March 22, 2015
by Kevin Ryan
This summer will mark the ninth anniversary of the Journal of 9/11 Studies. In that time, my co-editors and I have published over 150 peer-reviewed articles and letters addressing various aspects of the 9/11 crimes. Although it can be hard, thankless work, the job of co-editor has also been rewarding and I’ve learned a great deal.
Journalof911StudiesThrough publishing articles in mainstream journals, I’ve learned that our peer-review process is at least as rigorous as that of others. At our Journal, submissions often fail to pass the editor’s initial assessment and are never reviewed. Of the remainder, dozens have failed to make it through the peer-review process to become published. It’s a disappointment when that happens but it’s important that whatever we publish lives up to certain standards. The end result is a treasure trove of reliable research, freely available on the web.

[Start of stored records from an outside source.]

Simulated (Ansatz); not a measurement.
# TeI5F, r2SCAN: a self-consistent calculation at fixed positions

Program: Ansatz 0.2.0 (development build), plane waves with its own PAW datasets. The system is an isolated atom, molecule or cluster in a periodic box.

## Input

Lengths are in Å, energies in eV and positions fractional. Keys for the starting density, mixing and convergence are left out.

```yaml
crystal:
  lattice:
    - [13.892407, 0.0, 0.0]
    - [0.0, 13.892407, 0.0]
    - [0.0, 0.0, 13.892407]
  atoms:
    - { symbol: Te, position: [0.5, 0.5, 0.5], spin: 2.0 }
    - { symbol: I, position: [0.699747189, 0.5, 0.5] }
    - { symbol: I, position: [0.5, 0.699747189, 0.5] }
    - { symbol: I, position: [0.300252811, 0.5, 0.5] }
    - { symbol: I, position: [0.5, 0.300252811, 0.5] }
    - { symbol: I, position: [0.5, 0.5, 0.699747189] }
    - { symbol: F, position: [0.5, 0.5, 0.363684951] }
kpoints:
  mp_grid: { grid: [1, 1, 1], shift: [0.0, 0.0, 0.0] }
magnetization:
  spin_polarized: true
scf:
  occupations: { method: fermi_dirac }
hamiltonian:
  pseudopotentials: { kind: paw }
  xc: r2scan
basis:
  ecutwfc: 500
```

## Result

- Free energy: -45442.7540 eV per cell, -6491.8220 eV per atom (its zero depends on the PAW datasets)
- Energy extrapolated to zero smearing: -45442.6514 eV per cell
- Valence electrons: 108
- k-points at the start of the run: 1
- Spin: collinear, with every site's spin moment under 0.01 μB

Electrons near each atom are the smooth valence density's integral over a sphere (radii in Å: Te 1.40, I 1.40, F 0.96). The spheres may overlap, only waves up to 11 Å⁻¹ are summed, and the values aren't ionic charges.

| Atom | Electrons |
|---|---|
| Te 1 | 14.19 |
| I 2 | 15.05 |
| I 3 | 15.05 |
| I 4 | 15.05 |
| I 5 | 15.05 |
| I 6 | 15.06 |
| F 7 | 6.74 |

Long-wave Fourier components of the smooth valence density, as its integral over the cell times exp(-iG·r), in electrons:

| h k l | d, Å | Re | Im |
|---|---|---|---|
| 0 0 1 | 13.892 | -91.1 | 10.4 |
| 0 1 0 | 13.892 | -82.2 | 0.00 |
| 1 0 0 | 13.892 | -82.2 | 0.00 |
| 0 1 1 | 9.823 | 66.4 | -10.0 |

For example, here are six articles and two letters that should be widely read.
Intersecting Facts and Theories on 9/11, by Joseph P. Firmage
This short article was published in August 2006. It presents a comparison of competing theories for what happened on 9/11 with respect to known facts. The comparison clearly shows that the “create a new reality” theory, in which U.S. officials were involved in the attacks, is by far more sensible than other possibilities.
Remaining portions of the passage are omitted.